I'm resisting to write this post.
I want to go check Instagram, reshuffle things on my desk or to stand up and walk away from the keyboard. My mind wants to do everything but not writing.
Why? Because it is not easy for me to write. It's a skill I'm training now during the 30 Days of Writing challenge. It is something I haven't been doing and I venture outside my comfort zone. My mind does not like that. My mind wants to do easy things. Minimal effort with immediate reward.
But I'm writing these words. My mind resists but I'm still putting one word after another.
Writing is not the only thing my mind resists. There is working out, cleaning the flat, taking care of myself, going for a walk, actual work on the list. There is always something else to do, another shiny thing to look at to keep my mind satisfied.
My mind wants to be where it is. It is comfortable here. Predictable. Nice and cosy. But that's not where the life is. There is no growth there. Nothing to make me a better person. Nothing to learn. Nothing to build upon.

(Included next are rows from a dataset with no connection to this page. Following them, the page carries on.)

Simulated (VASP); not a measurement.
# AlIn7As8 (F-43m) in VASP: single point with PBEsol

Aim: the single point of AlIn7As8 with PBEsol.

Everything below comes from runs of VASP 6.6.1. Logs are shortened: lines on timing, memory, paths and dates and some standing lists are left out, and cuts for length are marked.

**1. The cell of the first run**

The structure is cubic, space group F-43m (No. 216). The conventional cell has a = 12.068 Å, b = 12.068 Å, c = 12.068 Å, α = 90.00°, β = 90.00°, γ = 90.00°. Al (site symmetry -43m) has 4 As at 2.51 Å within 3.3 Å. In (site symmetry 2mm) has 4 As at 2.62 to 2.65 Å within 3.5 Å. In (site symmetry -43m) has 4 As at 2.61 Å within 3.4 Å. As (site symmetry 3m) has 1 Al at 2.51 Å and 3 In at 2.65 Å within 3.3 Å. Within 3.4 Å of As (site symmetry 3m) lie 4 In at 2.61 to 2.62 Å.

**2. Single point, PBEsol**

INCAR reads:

I've had to break my mind to start writing today's post. I just sat down and start writing. But even then my mind said, "eh, it's not good, scrap it, start again". Do you see how sneaky it is? It was playing the perfectionists card to stall me until it is too late and I have to go sleep.
I'm forcing myself to write every word of this post. It is challenging. But that's where life and growth lies.
I'd like to say thank you to my mind. Thanks to you and your resistance I now know what should I do.